But these days, burning books might not be as costly for society anymore. Information can now be transmitted efficiently to a huge audiences that, unless you are the government of China, nothing you do can effectively prevent the spread of the ideas in those books.
With respect to the latest case of book burning, I feel that the action itself was not that significant. Some people wanted to show that they disagreed with certain ideas, bought books they didn’t like and burned them. In a way, such a demonstration is actually good for promoting the books. The burners derived utility from the bonfire, and I assume the costs for buying and burning the books were minuscule for them compared to the benefits they received from burning the books. Life goes on and no one was harmed.
What I am more concerned about is the idea that this action was a symbol of people enforcing the law themselves because the legal authorities did not perform their job properly. In short, the burning was an act of vigilantism. Now that’s a serious matter. Expressing your thoughts publicly is a right guaranteed by the Constitution. Enforcing the law by yourself? Not so fast.
Why should people be prevented from enforcing the law by themselves? Why can’t we let them to do what the authorities should actually do in the first place? We’ve seen many cases when we feel so helpless with law enforcement in Indonesia that some of us think it’s acceptable for certain criminals to be tried by the masses. It would be more efficient, and it serves them right. Right?
The answer is no. Despite the alluring character of vigilante acts in movies and comics (who doesn’t love superheroes crushing criminals that cannot be touched by the law?), it is not efficient at all if we allow people to assume the role of judge and jury.
First, there are procedural standards that must be satisfied before we can punish someone for conducting criminal activities. Although there are costs associated with such a process, we still need it simply to avoid additional costs that might occur in case we punish the wrong person. The less the chance of being punished, the cheaper the cost of doing crime and the higher the cost to the society.

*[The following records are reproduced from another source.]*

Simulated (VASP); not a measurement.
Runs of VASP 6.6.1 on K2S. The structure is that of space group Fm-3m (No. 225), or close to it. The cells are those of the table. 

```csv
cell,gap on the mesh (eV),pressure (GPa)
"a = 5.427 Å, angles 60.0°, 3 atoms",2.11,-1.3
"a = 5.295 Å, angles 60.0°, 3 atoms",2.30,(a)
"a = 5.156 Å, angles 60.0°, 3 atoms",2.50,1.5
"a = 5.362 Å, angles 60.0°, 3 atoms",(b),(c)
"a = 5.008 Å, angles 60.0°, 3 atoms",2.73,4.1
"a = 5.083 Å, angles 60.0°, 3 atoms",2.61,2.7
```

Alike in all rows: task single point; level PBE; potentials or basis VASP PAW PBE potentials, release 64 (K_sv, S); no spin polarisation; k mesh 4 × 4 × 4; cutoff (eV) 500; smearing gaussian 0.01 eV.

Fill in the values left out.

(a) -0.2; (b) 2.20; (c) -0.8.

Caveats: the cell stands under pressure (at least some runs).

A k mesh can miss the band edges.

Second, there should also be a clear standard of violation for enforcing the law. You can’t simply punish an act if you can’t justify the adverse effects to society or certain individuals. Moreover, even when you think you are being harmed by an act, we should also consider whether the benefits of having such an act would still be bigger than its costs. In antimonopoly law, we call this the rule of reason analysis. We determine whether an act should be deemed illegal based on its economic effects to the welfare of the society.
Third, the remedy should also be clear. If we feel that an act adversely affects a person, such a person would be entitled to a remedy. In such a case, we must ensure that the remedy is fair and proportionate to the damages caused by the act. If you can’t justify the damages, there should be no remedy — it’s as simple as that.
This is why in a war of thoughts, it is very tricky to satisfy the three elements above. We can’t accurately judge the correctness of a thought if it stays only as a thought. We can’t assess the damages caused by a thought if it only affects your thoughts. And therefore, we can’t declare a proper remedy for the damages that are non-existent.
There are better ways to fight a thought, and one of them is making a counterargument which I am currently doing through this article. You are free to attack other people’s thoughts, but that war should stay in the realm of words.
Asking law enforcement to join the debate or thinking that you may represent them will only complicate the process. Without clear guidelines, it will become another waste of tax payer money and create unnecessary social unrest.
Fight your war by yourself and fight it decently.